Self-directed, Personalized Professional Learning with the Educator Canvas
By MICHELLE BLANCHET
Teachers are going above and beyond to learn and grow to best equip their students. We wonder how we can best support educators to apply learning even from informal settings? Edcamps, twitter chats, voxer book clubs, Clubhouse, FB Live events (with experts), and conversations with students are all becoming valuable ways through which teachers are learning through collaboration and virtual communities. We believe that this sort of self-directed, personalized learning is incredibly powerful in helping educators to solve challenges and provide new opportunities to their students.
We created the Educator Canvas to support educators as they innovate and test out new ideas that they believe will improve outcomes for their students. These are the kinds of topics that often seem to be trending in education circles:
- How can restorative justice be used to empower my students?
- How do I improve my students’ virtual learning experience?
- How can I support my students’ mental well-being?
- And so on…
Teachers and communities are looking for timely, relevant solutions to the problems they face – and are actively seeking answers however they can. We want to help educators take what they’re learning and apply it to their practice. That’s why we created a simple tool – that anyone could download – to help individuals go from problem to possibility, or from idea to action. We know that implementation of new ideas is difficult. The Educators Canvas can provide a guiding framework to help teachers think through how to best incorporate new ideas in the classroom. Most individuals are not trained in design thinking or lean methodology so this tool helps take teachers through a modified process so they can implement new ideas effectively. Our hope is that the Edu Canvas can support teachers as they continue to improve teaching and learning for students while also demonstrating the power of informal learning.
We’ve used the Educator Canvas (and earlier versions) in a variety of settings.
- Open-ended collaborative workshops: in our work with PBS Education we were able to invite educators from various communities to come in for a day of collaboration. Working in groups, teachers could work to solve a challenge together or they could pick a classroom pain point and attempt to design a solution. Using this type of tool, facilitated dialogue and enabled teachers to leave with an idea to test out in their classroom. Most of the workshop time focused on collaboration and coaching so people could better understand their challenge and work together to develop ideas on how to solve it.
- We’ve had instructional coaches and PD facilitators use our tools. For example, in one district in Iowa (Centerville) the technology director decided that instead of mandating technology tools (for when the school switched from in-person to remote learning), she would showcase some tools and let teachers decide how they would create their own remote learning experience. Using the Educator Canvas, teachers had enough guidance to personalize how they would integrate tech and design their remote learning experience in a way that worked best for the and their students.
Adopt & Adapt
This does not take long to implement. The Educator Canvas will always remain a free tool that can be downloaded on our website at www.theeducatorslab.com.

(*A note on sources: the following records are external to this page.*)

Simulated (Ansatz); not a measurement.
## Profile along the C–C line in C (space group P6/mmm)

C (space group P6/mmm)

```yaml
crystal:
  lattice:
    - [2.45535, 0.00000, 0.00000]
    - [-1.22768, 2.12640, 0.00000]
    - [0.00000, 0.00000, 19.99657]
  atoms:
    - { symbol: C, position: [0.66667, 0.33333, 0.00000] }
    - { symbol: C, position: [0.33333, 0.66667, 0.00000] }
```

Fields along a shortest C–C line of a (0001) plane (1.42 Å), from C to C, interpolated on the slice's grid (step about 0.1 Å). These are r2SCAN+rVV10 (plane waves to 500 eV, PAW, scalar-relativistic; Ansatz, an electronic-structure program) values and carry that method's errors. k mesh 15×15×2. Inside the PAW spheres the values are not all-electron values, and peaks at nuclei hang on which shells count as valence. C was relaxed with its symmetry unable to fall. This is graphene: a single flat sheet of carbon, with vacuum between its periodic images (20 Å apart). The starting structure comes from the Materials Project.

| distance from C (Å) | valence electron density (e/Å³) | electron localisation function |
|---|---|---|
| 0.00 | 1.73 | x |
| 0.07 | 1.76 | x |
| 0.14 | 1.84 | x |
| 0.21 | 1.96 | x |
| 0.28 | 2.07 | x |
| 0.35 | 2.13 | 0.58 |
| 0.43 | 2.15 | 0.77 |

The Educator Canvas can be used for a variety of occasions to help with project management and implementation. If your school has a challenge you could pose a challenge question and then give the Educator Canvas to help participants figure out how to solve it. If you’re running an Edcamp or a traditional PD workshop, you could give the Educator Canvas as the follow-through piece. This would enable educators to have the opportunity to do something with the ideas they’ve learned and apply it to their practice.